Tuesday, July 08, 2008

The case for case sensitive OpenID URL checking

URLs on the Internet are case sensitive by definition.  Some web servers choose to be case insensitive.  To treat OpenID urls as anything but case sensitive for purposes of identifying a user introduces a grave security risk.  Implementers of OpenID should be cautious when using case-insensitive string comparisons and be aware that in most cases checks should be case sensitive.

OpenID Claimed Identifiers

Consider the tale of three URLs:

  1. http://MYPROVIDER.org/myuser
  2. http://myprovider.org/myuser
  3. http://myprovider.org/MYUSER

If entered into an OpenID login box, which combination of these URLs are guaranteed to represent the same identifier and therefore the same person?  (go ahead and think about it)...

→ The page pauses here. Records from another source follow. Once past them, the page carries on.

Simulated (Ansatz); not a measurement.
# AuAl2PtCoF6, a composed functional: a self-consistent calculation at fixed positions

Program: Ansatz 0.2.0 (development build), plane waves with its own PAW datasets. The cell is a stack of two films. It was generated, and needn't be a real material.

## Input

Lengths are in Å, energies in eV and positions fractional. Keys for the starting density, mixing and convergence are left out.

If you decided all three, from an intuitive user perspective, you'd be right.  But from a security perspective, only 1 and 2 should be recognized as the same.  An RFC-abiding, self-respecting web server may be case sensitive for the path in its URL.  Linux/Apache servers may be configured this way quite easily, perhaps even by default in some cases.  Therefore an OP that does not take specific precautions to prevent multiple identifiers that differ only in casing from existing simultaneously would be open to the following attack:

  1. User A visits myprovider.org and acquires the myprovider.org/myuser identifier.
  2. User A visits somerp.com and logs in as myprovider.org/myuser.
  3. User B seeks to spoof User A's identity on somerp.com. 
  4. User B visits myprovider.org and acquires the myprovider.org/MYUSER identifier.
  5. User B visits somerp.com and logs in as myprovider.org/MYUSER.
  6. somerp.com does a case insensitive comparison and considers User B to be the same person as User A.  somerp.com grants all access that User A should get to User B.

Now, who broke a rule here?  Although some might argue that myprovider.org is a poor Provider, it hasn't actually violated any RFCs or the OpenID spec.  And since somerp.com has no way of knowing whether given Provider is case sensitive or not, to prevent the above identity spoofing scenario it MUST perform a case sensitive comparison.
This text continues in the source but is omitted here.